Despite rumours that the death penalty for gay people has been removed from the bill, Mugisha insists that it is logistically impossible: “The committee said they have completed their report, and the committee cannot change the legislation. What they can do is, they can only make recommendations in their report. So right now we are talking about legislation that has the death penalty”.
Advocates for LBGT community are in danger
If the bill passes, Mugisha says he is as good as dead: “The fact that I’ve already said in Uganda that I’m gay, and that I’m an advocate for LGBT (Lesbian, Gay, Bisexual, Transgender and Intersexual) activist rights, that means I’m promoting homosexuality in Uganda, according to this bill. This legislation, if passed into law, it would automatically make me a serial offender and I would be sentenced to death”.
According to Chris Johnson at the Washington Blade, however, a dispute over another, unrelated bill has stopped Parliamentary progress, meaning that the session may end for the season before the “kill the gays” bill can be passed. That would buy some time to fight it, but without a huge cultural shift, particularly one encouraged by Western donors, the bill will probably return down the road.
Gay rights are human rights
Sexual Minorities Uganda (SMUG) represented by Frank Mugisha received the 2011 Rafto Prize for their work to make fundamental human rights apply to everyone. The same year, 2011, SMUG and Frank Mugisha received Robert F. Kennedy award for human rights.
Mugisha says the awards have had the desired effect. Being a LGBTI activist in Uganda is not an easy task, and it comes with a grave risk. After a year that brought the LGBTI movement in Uganda international attention and publicity, Frank Mugisha proclaims: “I see a huge change here, mostly with the young people, there have been huge improvements”. Mugisha explains that his personal profile has been heightened, giving him more protection which enables him to deal with the aggressive law enforcers in Uganda: “When I go to police stations they will know who I am and won’t harass me, because I have a high profile”.
Annika Rodriguez, coordinator of the Norwegian LGBT organisation Landsforeningen for Lesbiske og Homofile’s (LLH) work, has travelled to Uganda several times, and knows both Mugisha and the situation well. She agrees with Mugisha’s assessments and adds that the awards have given the LGBTI activists more faith in themselves and their cause: “The overall human rights situation in Uganda is serious, but in regard to the LGBTI community there have been some improvements made over the last year”.
Both Mugisha and Rodriguez agree that it is important to highlight that the LGBTI movement’s fight is not for a special set of rights, but for human rights. Mugisha says: “Most of all, the awards have been instrumental in showing that gay rights are human rights. They are rights like any other rights. The awards have given my movement more legitimacy”.
The role of the international community
The international community has a role to play in helping LGBTI people in Uganda, but what their role should entail is a subject for discussion. While some believe a solution is to withhold funds, others believe this will only make the situation worse for LGBTI people.

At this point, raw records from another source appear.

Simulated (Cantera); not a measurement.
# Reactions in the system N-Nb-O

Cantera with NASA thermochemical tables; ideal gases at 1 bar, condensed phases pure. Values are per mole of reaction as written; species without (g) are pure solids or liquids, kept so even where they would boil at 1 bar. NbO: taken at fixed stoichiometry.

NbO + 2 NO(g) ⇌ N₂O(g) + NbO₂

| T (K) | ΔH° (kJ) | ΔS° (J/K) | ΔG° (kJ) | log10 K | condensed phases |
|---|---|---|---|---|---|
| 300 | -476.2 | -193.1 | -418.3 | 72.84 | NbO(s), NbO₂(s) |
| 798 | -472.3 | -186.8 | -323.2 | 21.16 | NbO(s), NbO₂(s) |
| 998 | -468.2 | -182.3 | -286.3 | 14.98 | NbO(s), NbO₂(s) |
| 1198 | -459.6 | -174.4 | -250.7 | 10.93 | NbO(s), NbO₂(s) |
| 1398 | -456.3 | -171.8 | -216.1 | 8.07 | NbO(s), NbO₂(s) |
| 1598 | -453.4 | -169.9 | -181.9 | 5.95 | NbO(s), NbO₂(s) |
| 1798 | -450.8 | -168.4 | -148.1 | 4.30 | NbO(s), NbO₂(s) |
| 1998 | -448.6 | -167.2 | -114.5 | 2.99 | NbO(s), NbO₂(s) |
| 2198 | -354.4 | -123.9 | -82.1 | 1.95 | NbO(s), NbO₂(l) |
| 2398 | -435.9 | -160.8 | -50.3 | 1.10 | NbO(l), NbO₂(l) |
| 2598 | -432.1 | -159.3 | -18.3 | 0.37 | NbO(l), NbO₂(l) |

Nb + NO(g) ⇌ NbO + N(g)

Mugisha is among the latter: “I never believe in stopping aid to Uganda, because Uganda benefits a lot from international support. I also want international partners to get engaged in all issues concerning human rights in Uganda, not only the discrimination of LGBTI people”.
Rodriguez supports him in this: “establishing a conditionality clause in regards to LGBTI people on aid is not the solution”. Rodriguez adds that it is important to recognize that this fight is a Ugandan fight: “We are supporters in this cause, not initiators. Change will not occur unless it comes organically from inside Uganda. Our role is to listen and support, not initiate”.
Rodriguez emphasises the importance of awards such as the Rafto Prize: “This is why these types of awards are so important. If you have prejudices against a group, hearing about a human rights organisation’s point of view might help you change your mind”.
Mugisha adds that in addition to bringing attention to the movement, the awards have personally given him inspiration: “The awards have further given me more inspiration to do my work and also inspired many more LGBTI people in Uganda, Africa and elsewhere in the world”.
Both Rodriguez and Mugisha explain the importance of dialogue and communicating about important issues, Mugisha says: “I can mention that the international pressure has created dialogue”.
The fight for human rights is far from over in Uganda. Mugisha encourages the international community to take more action: “Get more engaged in supporting grass root civil society here in Uganda”. “The international community should ask progressive religious leaders to partner with us, so that we can begin the conversation”, he adds.